I am working through Rordam's book on $K$-Theory for C$^{*}$-algebras and I am stuck on one detail in exercise 8.17.
Let $A$ be a unital C$^{*}$-algebra. In this book, the stabilization $\mathcal{K}A$ of $A$ is defined to be the limit of the following inductive sequence:
$$ A\overset{\varphi_{1}}{\longrightarrow}M_{2}(A)\overset{\varphi_{2}}{\longrightarrow}M_{3}(A)\overset{\varphi_{3}}{\longrightarrow}\cdots\longrightarrow (\mathcal{K}A,\{\kappa_{n}\}_{n=1}^{\infty}), $$
where $\phi_{n}\colon M_{n}(A)\to M_{n+1}(A)$ is given by $\varphi_{n}(a)=\pmatrix{a & 0\\ 0 & 0}$, and the $\kappa_{n}\colon M_{n}(A)\to\mathcal{K}A$ are injective.
Let $\mathcal{U}_{n}(A):=\{u\in M_{n}(A):u\text{ is unitary}\}$ and $e_{n}=\kappa_{n}(1_{n})$, and define $\rho_{n}\colon\mathcal{U}_{n}(A)\to\mathcal{U}(\widetilde{\mathcal{K}A})$ by $\rho_{n}(u)=\kappa_{n}(u)+1-e_{n}$.
For a unitary of the form $v=(b,1)\in\widetilde{\mathcal{K}A}$, I was able to prove that
$$ \lim_{n\to\infty}\|v-(e_{n}ve_{n}+(1-e_{n}))\|=0\qquad(*) $$
However, the exercise then states to use $(*)$ and exercise 2.8 to prove the following:
There is an $n\in\mathbb{N}$ and a $u\in \mathcal{U}_{n}(A)$ such that $v\sim_{h}\rho_{n}(u)$.$\qquad(**)$
This is the part I am unable to figure out. I know that two given two unitaries $w_{1},w_{2}$, then $w_{1}\sim_{h} w_{2}$ if $\|w_{1}-w_{2}\|<2$, but I am really unsure how to piece this, $(*)$, and exercise 2.8 together to prove $(**)$.
Below, I have copied exercise 2.8 for reference:
As a final note, I should point out that the ultimate purpose of this problem is to prove that $\mathcal{U}(\widetilde{\mathcal{K}A})/\mathcal{U}_{0}(\widetilde{\mathcal{K}A})\cong\mathcal{U}_{\infty}(A)/\sim_{1}\cong K_{1}(A)$, which, assuming $(**)$, I was able to prove.

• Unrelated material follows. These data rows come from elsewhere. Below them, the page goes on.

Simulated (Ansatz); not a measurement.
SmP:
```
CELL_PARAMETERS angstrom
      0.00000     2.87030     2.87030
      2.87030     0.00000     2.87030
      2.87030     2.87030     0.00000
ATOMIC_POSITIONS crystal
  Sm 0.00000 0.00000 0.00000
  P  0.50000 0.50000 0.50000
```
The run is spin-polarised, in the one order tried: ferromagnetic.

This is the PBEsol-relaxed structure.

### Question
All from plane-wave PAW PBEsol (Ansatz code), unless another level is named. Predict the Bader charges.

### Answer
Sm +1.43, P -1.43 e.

Note that $e_n b e_n$ is in the image of $\varphi_n$ and that $e_nbe_n\to b$ (this is $(*)$ expressed in another way). Further since $1+b$ is unitary in $\widetilde{\mathcal {KA}}$ you have that $1+e_nbe_n$ converges to a unitary and as such $$(1+e_nb e_n)^*(1+e_nbe_n) = 1 + e_n (b+b^*+ b^* e_nb )e_n$$ converges to $1$, ie $e_n(b+b^*+b^*e_nb)e_n\to 0$ and $\|e_n-(e_n+e_nbe_n)^*(e_n+e_nbe_n)\|\to 0$, the same with $e_n-(e_n+e_nbe_n)(e_n+e_nb e_n)^*$. Replace every $e_n$ by $1_n$ and apply the exercise in the picture to find an $n$ and a unitary $u$ in $M_n(\mathcal A)$ for which $\|u-(e_n+e_nbe_n)\|$ is arbitrarily small.
Then $\rho_n(u) = u+(1-e_n)$ is unitary in $\widetilde{\mathcal{KA}}$ and $$\|\rho_n(u) - (1+b)\| ≤ \|u-(e_n+e_nbe_n)\|+\|e_nbe_n-b\|.$$ Now both terms can be made arbitrarily small in particular $<2$, which by the criterium in the question implies $\rho_n(u) \sim_h (1,b)$.